Chelsea Handler partners with Netflix for new talk show

The normal procedure for reviewing a late night show is for critics to assess the host on the first night while trying their hardest to emphasize how unfair it is to review a talk show based on its premiere episode. But, in honor of Chelsea Handler’s new Netflix talk show, “Chelsea,” I decided to wait and give her the first week of her strange Wednesday-Thursday-Friday air pattern before settling in to review the show.
During the first episode, Handler repeatedly tells the audience, in the studio and at home, that “Chelsea” isn’t a typical talk show, even though it is.
The first difference is the weird Netflix release situation. There are three shows that drop every week at the same exact time around the world, even if that time is likely to be inconvenient for much of the world. Netflix doesn’t care about live viewership, but I do think it is important to mention that the first episode seemed like it was generating a lot of interest on Twitter. But, I haven’t heard a word about the show since. That probably has to do with the fact that “Chelsea” is a typical talk show.

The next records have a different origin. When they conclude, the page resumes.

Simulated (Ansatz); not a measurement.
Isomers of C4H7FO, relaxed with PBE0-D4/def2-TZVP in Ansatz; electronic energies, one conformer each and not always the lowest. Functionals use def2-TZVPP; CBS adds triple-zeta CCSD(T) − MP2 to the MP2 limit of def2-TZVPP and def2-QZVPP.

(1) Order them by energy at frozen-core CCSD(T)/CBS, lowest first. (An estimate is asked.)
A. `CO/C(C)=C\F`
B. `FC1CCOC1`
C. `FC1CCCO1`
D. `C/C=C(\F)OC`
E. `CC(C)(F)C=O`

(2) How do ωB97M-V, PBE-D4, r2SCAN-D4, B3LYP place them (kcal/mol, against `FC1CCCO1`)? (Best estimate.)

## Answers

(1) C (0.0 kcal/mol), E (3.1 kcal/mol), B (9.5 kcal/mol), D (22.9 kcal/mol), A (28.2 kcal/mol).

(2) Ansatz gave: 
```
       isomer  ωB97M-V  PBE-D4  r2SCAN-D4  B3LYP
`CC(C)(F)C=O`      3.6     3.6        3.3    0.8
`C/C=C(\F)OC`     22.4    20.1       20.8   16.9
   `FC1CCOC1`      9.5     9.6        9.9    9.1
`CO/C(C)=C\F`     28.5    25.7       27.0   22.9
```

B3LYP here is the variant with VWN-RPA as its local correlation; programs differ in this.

The second aspect of the show that is different than most is that there is no monologue, or so Handler proudly told us in Wednesday’s premiere on May 11 as part of a monologue about the lack of monologues.
The second episode, which premiered on May 12, started off with Handler having a conversation with the audience about their favorite sleep aids. So, yes, there was technically no monologue in this episode. But, Friday’s third episode, released on May 13, began with Handler standing center stage discussing why she doesn’t know anything about superheroes but also doesn’t care to know. Unfortunately, this wasn’t as much of a monologue as it was a directionless ramble.
But, I do have to give Handler some props here. I admire her for walking away from the standard opening monologue that so many late night hosts implement. Handler just needs to find her footing, and she will be fine. It just wasn’t the best plan to start the show talking about not doing monologues by performing a monologue.
Another plus for Handler is that her studio has at least three different locations to conduct interviews, a very different look from your typical talk show. After just three episodes, I am still not quite sure which sitting areas are reserved for which types of guests.
My least favorite location would be the corporate glass desk accompanied by two horribly uncomfortable office chairs. The table has only had one interview with TED curator-in-chief Chris Anderson that was mostly an excuse for Handler to play her fake TED Talk on the nature of time.
The location that has gotten the most use thus far is a fun arc of sofa parts, built around a low wooden coffee table. This is where Handler puts people she is friendly with. So, during her interview with Drew Barrymore, they sat around the coffee table enjoying a bottle of Barrymore’s new wine while talking about her recent divorce, a touchy subject that I thought would never be discussed, but Handler just went for it.
Finally, there are two padded, comfy chairs where Handler spent the whole third episode with Chadwick Boseman who plays the Black Panther in “Captain America: Civil War.” This is where Handler went on and on about how little she knows about superhero movies and comic books. All Boseman did was sit there smiling and nodding, probably wondering how this was helping him promote his movie in the slightest bit.
One of the best features of the show is the recurring star, Handler’s dog Chunk. Chunk is always so happy to greet the guests and beg for Handler’s attention. The show needs more Chunk.
One thing Handler has always been known for, particularly in the talk show format and in her recent Netflix documentary “Chelsea Does,” is disingenuously parading her alleged ignorance but then countering it with an eagerness to learn and absorb all of this new information, a curiosity that often comes from unexpected directions. For example, whenever I see Pitbull, I am usually the person pressing the fast forward button, but after Handler transitioned into asking him questions about his SLAM! charter school and the teachers who inspired him, I have never witnessed such a sympathetic Pitbull in my life. It was a nice change from the Mr. Worldwide we usually see.
A filmed dinner party with Handler, Chris Evans and other members of the “Civil War” cast members lagged on when Handler wasted time on lame comic book jokes, but when the conversation shifted to gender disparities in Hollywood, it suddenly become interesting. Although this doesn’t get great conversation, this is the best thing about “Chelsea.” It forces the guests to think on their feet, even though it probably won’t continue because guests and their publicists will soon catch on to Handler’s tactics.
I do have to say it is a refreshing change to see Handler not have a whole show dedicated to making fun of celebrities and pop culture events. That is every talk show, late or morning. Inquisitive “Chelsea” is a talk show host I can get on board with. Not every episode will be the same, and that’s what makes it so appealing. Through its first three episodes, “Chelsea” is a pretty straightforward talk show that needs some work but is overall a promising venture for Netflix and Handler.